Make a Difference Where You Are

I can remember years ago when I was in children’s minstry having the experience of being greeted in the grocery store by a woman whose daughter was in my ministry. I have had football coaches and players come up to me at church functions to say hello because I was a referee for their games. Once I even found myself on the phone with a customer service representative who turned out to be the parent of a child in my ministry. Enough of these occurences have caused me to become more aware of the fact that I am part of a community. I do not lead in a vacuum and neither do you. No matter how much we might want to compartmentalize our lives, the vivid truth is that there is a greater connectedness between home and work and church and extracurriculuar than we might realize. Authenticity compels me to be the same person regardless of the context where I find myself. 
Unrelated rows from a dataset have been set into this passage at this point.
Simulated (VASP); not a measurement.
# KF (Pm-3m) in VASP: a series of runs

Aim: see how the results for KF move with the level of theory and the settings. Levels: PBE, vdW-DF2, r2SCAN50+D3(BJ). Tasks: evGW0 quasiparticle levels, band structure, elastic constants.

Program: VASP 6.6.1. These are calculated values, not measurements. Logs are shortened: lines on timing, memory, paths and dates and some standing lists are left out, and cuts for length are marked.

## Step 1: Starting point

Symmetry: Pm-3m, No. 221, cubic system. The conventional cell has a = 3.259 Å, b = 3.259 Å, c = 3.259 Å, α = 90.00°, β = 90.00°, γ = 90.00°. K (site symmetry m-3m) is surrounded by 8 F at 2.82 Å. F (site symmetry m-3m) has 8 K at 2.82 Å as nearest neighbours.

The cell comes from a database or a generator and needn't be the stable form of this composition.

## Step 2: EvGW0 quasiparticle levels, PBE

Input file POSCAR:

As a leader, people are watching me for various reasons. Maybe they want to see how a follower of Christ responds to certain situations. Maybe they know that I am leading in one context and are observing my authenticity. Maybe I am just the loudest person in the group (which is very typical)!

So, what does leadership look like in my community? Going back to leadership as influence, community life is all about points of influence. Do I influence in a good and positive direction? Do I provide hope and stability? Am I seen as a healthy role model? Ultimately, do people see Christ or at least become curious about Christ as they watch my life?

In considering my community, there are four basic characteristics that I want to be known for. These apply at home, at church, in the mall or on the football field or anywhere else I might find myself.

First, I want to be known as trustworthy. I want my words to be credible and my actions to be authentic. It is easy to speak the truth when people are watching or I am engaged in a conversation. But what do I do when I am given incorrect change at the store? If, as a football official, I am supposed to uphold justice and fairness, but am seen in the community as a liar, my credibility is severely undermined. There is a great concept of truth that states if you always speak truth, you never have to remember the story. Being trustworthy is actually as simple as speaking truth and sticking to the single story that actually happened. 

I also want to be known as a generous leader. While generosity is most often equated with finances, it also speaks to how I spend my time and how freely I share my story or advice. Leading in the community means that I do what I can to improve and enhance life. Maybe I volunteer at church, serve at a community event or look for ways to mentor upcoming generations. Nobody really wants to be around a stingy or selfish person, so I strive to choose generosity with what I have. 

Effective community leadership also requires that I am caring and compassionate. This is as simple as making it easy for somebody to cross the street when I am driving. I don’t know about your city, but in mine, it has become an adventure to use the crosswalk because far too many drivers are self-absorbed and in a hurry. How would I respond if I arrived at the scene of an accident? What about the kid in line at Starbucks who comes up short for her venti quad super-sugar extra whipped cream drink? I need to slow down a bit, see the world around me, and look for ways to care for others.

Finally, I want to be seen in my community as a leader who stands for justice. I want to be on the side of the underdog and to speak on behalf of the marginalized. Whether this applies to people who have become homeless, families affected by special needs, or just a small child attempting to be noticed by a store clerk, great leadership looks for and acts upon opportunities to elevate the people nearby. I truly hope that I am seen as this type of a leader. 

So, what about you? What does leadership look like in your community? What other characteristics would you add to my list and, more importantly, how are you doing in living up to these standards? Leadership is influence and our communities are a great place to exert the influence that we have – this is how to truly make a difference right where you are!